Pierre MAURICE (1868-1936)
Overture, La nuit tous les chats sont gris, Op 35 (1924), [4:51]
Pêcheur d’Islande, impressions musicales d’après Pierre Loti, Op 8 (1895, rev 1911) [23:14]
Francesca da Rimini, poème symphonique d’après Dante, Op 6 (1899) [14:21]
Daphné, prélude pour orchestre, Op 2 bis (1894-7, ed. Adriano) [3:15]
Suite: Perséphone, Op 38 (1930) [27:12]
Fugue for stringed instruments, Op 20 (1901) [5:00]
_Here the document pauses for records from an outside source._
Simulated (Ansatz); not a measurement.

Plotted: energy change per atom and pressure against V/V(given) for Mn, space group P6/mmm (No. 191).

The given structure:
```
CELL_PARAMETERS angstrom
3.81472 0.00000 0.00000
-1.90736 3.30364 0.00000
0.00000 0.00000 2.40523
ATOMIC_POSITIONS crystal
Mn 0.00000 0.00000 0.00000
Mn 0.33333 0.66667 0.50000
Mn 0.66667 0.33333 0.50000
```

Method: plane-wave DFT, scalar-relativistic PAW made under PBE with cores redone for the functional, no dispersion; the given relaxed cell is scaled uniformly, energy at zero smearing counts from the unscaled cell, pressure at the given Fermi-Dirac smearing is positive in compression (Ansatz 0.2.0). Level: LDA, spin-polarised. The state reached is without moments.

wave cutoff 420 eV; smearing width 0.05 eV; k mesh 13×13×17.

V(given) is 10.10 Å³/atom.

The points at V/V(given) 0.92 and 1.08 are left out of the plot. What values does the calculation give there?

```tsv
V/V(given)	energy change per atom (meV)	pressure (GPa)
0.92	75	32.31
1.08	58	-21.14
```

Moscow Symphony Orchestra/Adriano
rec. Mosfilm Studios, Moscow, January 2003. DDD
STERLING CDS 1053-2 [78:17]

As obscure as the Swiss composer Pierre Maurice undeniably is to us today, in his own time he was reasonably well connected. Amongst his array of teachers were Massenet, Fauré, Lavignac and Gédalge, he knew Jaques-Dalcroze (see review of his music also on Sterling), Guy-Ropartz and Koechlin, and his music, which enjoyed performances across Europe, attracted the attention of conductors such as Mahler and Weingartner. Curiously for a composer who had studied in Paris, whose music was titled in French and exhibited many Francophile characteristics, Germany was the country where he scored his greatest successes and where he settled for almost twenty years, returning to his native Switzerland only after the close of the Great War. However, Maurice was a devoted follower of Wagner, so it was only natural that he should look first and foremost to Germany as his spiritual home. After his death, on Christmas Day 1936 from a suspected stomach ulcer, his music fell into almost total neglect.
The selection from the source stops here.